Oil prices rise ahead of US fiscal-cliff talks

Oil prices rise as US leaders convene for last-minute fiscal-cliff talks

BANGKOK (AP) -- The price of crude rose Friday, following stock markets in Asia higher hours ahead of a last-ditch effort in Washington for political leaders to strike a budget deal before the year-end deadline.

Benchmark crude for February delivery rose 13 cents at late afternoon Bangkok time to $91 per barrel in electronic trading on the New York Mercantile Exchange.

The contract fell Thursday following a reported drop in U.S. consumer confidence and growing pessimism that President Barack Obama and Republican lawmakers will reach a compromise on ways to avoid the so-called fiscal cliff — hundreds of billions of dollars in government spending cuts and tax increases that take effect automatically in 2013 unless lawmakers act.

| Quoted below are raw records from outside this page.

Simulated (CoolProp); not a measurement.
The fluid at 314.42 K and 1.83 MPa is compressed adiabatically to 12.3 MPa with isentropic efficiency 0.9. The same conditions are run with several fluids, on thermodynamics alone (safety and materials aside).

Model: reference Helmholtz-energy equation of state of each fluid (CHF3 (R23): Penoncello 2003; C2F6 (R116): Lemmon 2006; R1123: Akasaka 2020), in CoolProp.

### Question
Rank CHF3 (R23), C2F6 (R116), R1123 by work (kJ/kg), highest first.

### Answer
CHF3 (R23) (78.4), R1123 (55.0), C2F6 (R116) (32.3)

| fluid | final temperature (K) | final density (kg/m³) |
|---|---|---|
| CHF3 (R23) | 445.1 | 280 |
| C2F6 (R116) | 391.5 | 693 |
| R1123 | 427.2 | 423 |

Hopes that a compromise might be reached were raised after Obama, who cut his Hawaii vacation short, invited congressional leaders to the White House for talks Friday.

In other energy futures trading:

— Wholesale gasoline fell 0.5 cents to $2.8166 a gallon.

— Brent crude, used to price various kinds of foreign oil, fell 12 cents to $110.68 per barrel in London.

— Heating oil fell 0.7 cent to $3.0417 a gallon.

— Natural gas lost 3.6 cents to $3.376 per 1,000 cubic feet.